Rather than hit up another top ten list of films from the last 12 months (mine would probably include The White Ribbon, A Prophet, Fantastic Mr. Fox, Milk, Fish Tank,  A Serious Man and Encounters at the End of the World amongst others) I instead decided to put one egg in one basket.

Its a weird egg too so I must apologise.

You know one of those ones with two yolks in it or a smaller egg? One of those that people might say is actually from 2008… you know?… one of them…

Over the last 8 months I have seen Charlie Kaufman’s almost unpronounceable first film as director, four times. I suppose its power the first time around was its comedy (yes it is in there) and its overwhelming ambition as a piece of film-making. In short at first glance I thought it was fascinating, exhausting and totally unique. Like forcing yourself to go for a run. The subsequent times, going over it, revealing in the details and the mood, the surprises and the brilliantly confusing road it treads, Synecdoche, New York has, has, in my mind now formed a completely amazing puzzle, a piece of work that I will no doubt see countless times.

Philip Seymour Hoffman plays Caden Coutard, a death obsessed play-write. His marriage with his artist wife (Catherine Keener) is on the rocks and after she leaves with his daughter for Berlin and success he gets to work on his masterpiece, living his life though it. A world, built as a play, mimicking and devouring his years.

As far as the term “in a nutshell goes”, that’s about it but the amount of balls out, mind boggling ingenuity that Kaufman has pumped into the two hours is nothing short of staggering. Art and life mix together, time slips by and the film becomes almost a means to its own end. There are jokes within jokes, film posters and books referenced within which have only been invented mere scenes earlier, burning houses, clues, potholes, dead ends and total and utter frustration but above all else it has more imagination and smarts than anything in recent memory.

It is granted that Adaptation had a similar theme, where film and artist were looked at as Auroborus. A snake eating its own tail, a sign of infinity and unending. What Kaufman does with that concept here is more frightening and complex and much, much more sad. Character’s become real, and unreal, Coutard’s set (a giant airship hanger of sorts) becomes a replica of the city its built in, complete with a smaller airship hanger, it’s as if every aspect of the film is a Russian doll. The performances are even treated so;

Samantha Morton’s horny/gawky box office girl is, played by Emily Watson within the “boundaries” of the play, while her brief affair with Coutard is mirrored outside it, while a stalker of 20 years, who may or may not be a manifestation of Coutard’s dead father is brought on to play the director himself. Hoffman’s performance is absolutely perfect as is his support, the editing is bizarre, layered and beautiful, Jon Brion’s score is as dream like as anything he has ever done and the film and passes years like seconds and there are as many amazingly sad moments as there are beautiful ones.

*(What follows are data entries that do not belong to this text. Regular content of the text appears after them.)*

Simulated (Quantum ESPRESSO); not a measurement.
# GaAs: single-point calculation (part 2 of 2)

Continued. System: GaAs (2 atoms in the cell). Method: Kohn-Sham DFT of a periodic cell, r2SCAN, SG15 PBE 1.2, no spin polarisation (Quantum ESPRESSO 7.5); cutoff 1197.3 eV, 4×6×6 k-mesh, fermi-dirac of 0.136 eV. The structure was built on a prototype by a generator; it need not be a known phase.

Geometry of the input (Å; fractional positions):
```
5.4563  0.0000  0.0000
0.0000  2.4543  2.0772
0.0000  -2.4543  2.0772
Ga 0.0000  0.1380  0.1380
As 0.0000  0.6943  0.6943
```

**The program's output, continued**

The film/play becomes more melodramatic to watch towards the end in much the same way that Adaptation became riddled with cliché, mainstream film twists and pop music. Despite this its leaps in bizarre developments come thicker and faster almost devouring itself. Whether or not this is on purpose or unintentional seams of little consequence as when the sheer weight of the films final 10 minutes presses down on you it’s suffocating.

Yes, it’s confusing, yes, it’s over reaching to a fault in places, yes it’s dark and to be brutal, quite depressing. In talking with numerous people young and old over last year it would seem to me that this is generally nowhere near as revered as Being John Malkovich, Adaptation or even Eternal Sunshine of the Spotless Mind in the causal cinema goers book but as Kaufman’s first film as a writer and director it really is most the most astounding achievement. A voice so strong in his writing that you get the feeling that has been a powerful tool in locking Spike Jonze into the style he now makes feature films in. Kaufman, some how manages to come across much darker, mixing David Lynch and Alain Resnais.

I have always felt left with when Caden gets his final cue from his new “director”, is not a sense sadness or pretension that hits me, but one of wonder and intrigue in a true mystery of a film that has not yet diminished ever after multiple viewings and which I’m certain will survive many many more.

The darkest, strangest, grandest and most head destroying film of 2009.